Found myself in a position I swore I would never be in: nanny. Just for three hours, just one day a week (the pay is really good). I go back pretty far with this family, keeping an eye on the little boy back at my old job while his Mom took fitness classes. He was/is very sweet–although we’re looming on his second birthday and entering the ‘terrible twos.’ His Mom just had another baby who is four months old and completely content to just sit and watch her brother. She can’t even focus on being fed she’s so focused on tracking her brother. This makes up for all the ‘neglect’ she receives as a second child–the two-year-old commands more attention. Despite this she is a happy and loving baby girl.

Last week the little boy and I spent a whole hour putting his stuffed animals in time out. They languished on the stairs, hidden by the baby gate, until brought out of their respective punishments and released back into the real world. “Why is the zebra going into time out?” I would ask. “For hitting Mara,” the boy replied solemnly. “Oh dear, that’s no good,” I said and off we’d go, zebra in hand, ready to put him back on the stairs. Hitting is a new discovery for this little boy, and his punishment is to sit on the staircase for two minutes. I think it’s interesting he’s processing this new development by executing the same discipline on his stuffed animals.

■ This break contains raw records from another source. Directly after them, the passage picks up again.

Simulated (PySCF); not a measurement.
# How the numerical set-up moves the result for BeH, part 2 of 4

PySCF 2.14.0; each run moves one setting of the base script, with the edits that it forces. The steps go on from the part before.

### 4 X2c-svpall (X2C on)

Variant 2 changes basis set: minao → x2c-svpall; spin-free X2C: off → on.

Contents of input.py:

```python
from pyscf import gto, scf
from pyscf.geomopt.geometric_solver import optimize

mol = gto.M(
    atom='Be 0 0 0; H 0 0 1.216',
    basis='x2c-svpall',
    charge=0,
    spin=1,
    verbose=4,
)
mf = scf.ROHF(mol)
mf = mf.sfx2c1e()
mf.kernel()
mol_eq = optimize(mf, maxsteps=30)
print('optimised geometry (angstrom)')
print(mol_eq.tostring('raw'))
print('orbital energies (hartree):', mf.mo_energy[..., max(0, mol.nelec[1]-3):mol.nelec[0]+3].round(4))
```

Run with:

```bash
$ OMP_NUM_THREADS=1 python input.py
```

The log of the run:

The baby can’t be fed unless her brother is distracted. The best distraction, admittedly, is 1/2 hour of Dora the Explorer. While the little boy watches TV the baby is fed. Simple, right? Not if Tivo decides not to work and the baby is screaming because she just woke up hungry and the little boy is losing patience and the Mom on the phone can’t give me the right instructions to get Dora to come on. It’s a disaster. While struggling with the TV I check on the little boy: I find my clogs in the kitchen sink with him about to turn the water on. “No, no, I don’t need my shoes washed,” I dump a handful of plastic cups and rubber dog toys in the sink for him to scrub. I give up on Dora. With the baby facing the opposite way I stuff a bottle in her mouth while eying her older brother–he has discovered the sponge excretes an enormous amount of water on the floor. “Not on the floor,” I bark. “Keep the sponge over the sink.” He only tries it a few more times before the message is received.

The baby is furious with me because I put her down to figure out Tivo and then put her down again to warm up her bottle. She cried huge crocodile tears, her face was bright red, and I could practically see her little heart breaking. She emitted little protest cries throughout her feeding but eventually forgave me. While I monitored the kitchen sink play, the baby watched eagerly from her swing. The mechanical device swings back and forth while playing tinny music. The baby is happy. The little boy is drenched from head to toe and is happy. The baby ‘blows out’ her diaper just when Mom shows up. I completely forgot about the diaper (kids usually poop while sleeping, right? Isn’t the first thing you do after a nap is check their diaper?). I barely figure out how to get the baby’s shirt over her head; luckily she’s still smiling. She’s thrilled to have such one-on-one attention from her baby-sitter. She coos and laughs at me with her little fingers. Wow.

The little boy is tired. He’s mad because I put my clogs on and am ready to go. He cries pitifully while his mother talks with me. We discuss preschool, waiting lists to go to preschool, soccer, the new development of hitting, the guilt she feels over not being able to spend much time with the baby. I’m a good listener, having spent all week with children her son’s age. I see a range of children, I can compare, I can assure her that he’s fine. He’s smart and a good kid despite the new hitting development. Starting preschool at three is fine–two is really young. The baby is learning so much from her brother, it’s ok if the Mom isn’t focused on her 100%. I’m glad to give her a three hour respite in the middle of her week. “It’s all good practice,” I say, for teaching and eventual parenthood. The little boy gives me a mournful wave. His zebra has been removed from time out and is sitting limply next to him. I wave good bye.